Photo: Marcio Sanchez (AP)

Cal women’s basketball coach Lindsay Gottlieb was about to board a plane in Denver with her year-old son Jordan on Monday when she was stopped by a Southwest Airlines employee, who demanded to see proof that she was Jordan’s mother. Even after Gottlieb showed Jordan’s passport, the employee was not satisfied, which Gottlieb suspects is because her son is mixed-race and she is white.

It’s reasonable for an airline employee to verify the identity of a young child during the boarding process, but Gottlieb says they nearly missed their flight because the employee was unconvinced when she offered his passport, the standard verification method. The employee claimed it was because Gottlieb and her son have different last names. However, Gottlieb’s fiancé Patrick Martin was present. The employee apparently asked for Jordan’s birth certificate and claimed they were required to do so by federal law, which they were not. When Gottlieb said she didn’t have Jordan’s birth certificate on her (why would she?), the employee said they would be satisfied if Gottlieb showed a Facebook post that proved she was her son’s mother.

Jordan, who was born last May, is a regular flier, and Gottlieb says she had never been stopped and asked to prove his identity before. She told the Washington Post yesterday, “We had a passport that verified our son’s age and identity, and both parents were present. But still being pushed further to ‘prove’ that he was my son felt disrespectful and motivated by more than just concern for his well-being.”
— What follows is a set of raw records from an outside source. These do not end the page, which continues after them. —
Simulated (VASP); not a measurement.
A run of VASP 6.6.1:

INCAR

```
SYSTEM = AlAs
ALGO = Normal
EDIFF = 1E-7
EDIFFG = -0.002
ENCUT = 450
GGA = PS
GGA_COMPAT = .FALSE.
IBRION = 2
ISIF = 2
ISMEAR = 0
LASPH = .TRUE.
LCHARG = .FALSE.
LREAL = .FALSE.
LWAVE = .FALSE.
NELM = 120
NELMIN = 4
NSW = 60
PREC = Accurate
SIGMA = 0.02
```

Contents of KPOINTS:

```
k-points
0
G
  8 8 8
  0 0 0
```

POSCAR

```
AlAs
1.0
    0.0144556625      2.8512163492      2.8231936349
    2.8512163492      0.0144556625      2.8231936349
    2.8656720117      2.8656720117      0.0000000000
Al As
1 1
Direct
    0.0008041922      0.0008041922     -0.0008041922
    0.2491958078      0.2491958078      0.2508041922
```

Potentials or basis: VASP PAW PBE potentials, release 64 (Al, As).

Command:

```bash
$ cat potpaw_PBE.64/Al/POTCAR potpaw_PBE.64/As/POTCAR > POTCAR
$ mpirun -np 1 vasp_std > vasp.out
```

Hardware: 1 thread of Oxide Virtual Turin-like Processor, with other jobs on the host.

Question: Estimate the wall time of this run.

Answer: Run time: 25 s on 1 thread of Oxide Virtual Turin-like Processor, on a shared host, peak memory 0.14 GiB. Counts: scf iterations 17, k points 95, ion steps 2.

Southwest released a statement and said they were sorry “if our interaction made this family uncomfortable.” Gottlieb also told the Post, “While it was upsetting and emotional, I realize that this was just one day of my life where I was uncomfortable and our family was made to feel ‘less than’ whereas others face similar situations on a daily basis. I hope the coverage this has received can serve as a learning opportunity and that all families — regardless of how ‘traditional’ they may or may not look — are treated with dignity and respect.”